Reviews

Jenufa Scottish Opera Festival Theatre

This was the first time I’ve seen Jenufa and indeed any of Czech composer Leos Janacek’s operas, so I was looking forward to a new experience. First performed in 1904 and known in his native land as “the Moldavian national opera”, Jenufa has continued to this day to be part of the international opera repertoire. This coproduction with Danish National Opera is sung in its original language of Czech but the setting has been moved from rural Moldava to rural Ireland. I’m not sure if that move makes any improvement in the telling of the story but it illustrates the universality of the main theme of the constricted role and place of women in a small-minded and superstitious social setting. Women generally seem to get a rough time of it wherever and whatever the circumstances in opera. Hearing the opera sung in a language of which I know not a word is also a first for me so thankfully the surtitles are there to illuminate the text!

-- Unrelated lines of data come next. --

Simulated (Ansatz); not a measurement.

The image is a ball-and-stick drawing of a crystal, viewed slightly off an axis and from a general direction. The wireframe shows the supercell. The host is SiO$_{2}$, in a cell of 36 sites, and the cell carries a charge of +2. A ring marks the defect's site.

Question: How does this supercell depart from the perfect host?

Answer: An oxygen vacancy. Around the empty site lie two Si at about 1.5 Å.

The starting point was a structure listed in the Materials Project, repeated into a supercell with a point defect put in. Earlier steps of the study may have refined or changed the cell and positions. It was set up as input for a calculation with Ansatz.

Jenufa is in love with Steva but he is a bit of a lad and doesn’t want to commit to marriage despite the fact that she is secretly pregnant with his child. He admires her “beautiful apple cheeks” but he fears that she is becoming more stern like her stepmother, the Kostelnicka, who heartily disapproves of him. Steva’s half-brother Laca, on the other hand, loves Jenufa unreservedly but when his love is rejected, he becomes jealous and, in an argument with her over Steva’s unreliability, he disfigures her on the cheek with his knife. This has the desired effect of turning Steva off Jenufa even more but doesn’t exactly help his cause with her. Things go rapidly downhill from then on. When the Kostelnicka discovers Jenufa is expecting a child out of wedlock, she is horrified that the family will be shamed and she hides her daughter away until the baby is born. Jenufa is blissfully happy with her little son but there seems no prospect of respectability as Steva has become engaged to the mayor’s daughter. The Kostelnicka can see no other solution but to remove the baby from the scene, pretending to Jenufa that he died while she was delirious with fever whereas, in reality, she has drowned him in the river. The awful truth is eventually revealed and the consequences must be paid.

Pretty stern stuff as you will agree but as an opera lover, you get used to that! The tragic storylines are usually offset by the glorious music and thankfully this is no exception. Lee Bisset as Jenufa, Peter Wedd as Laca and Kathryn Harries as the Kostelnicka are the standouts for me. The performances of Bisset with her heartrending lullabies to her baby and Harries as a strong woman hidebound by social convention and wracked with guilt over the dreadful deed she has committed are outstanding. The orchestra, conducted by Stuart Stratford, plays Janacek’s driving and dramatic score to perfection and the action is tense and gripping.

Thankfully there is a happy end of sorts with Jenufa and Laca finally recognising their true love for each other and that they can have a future together.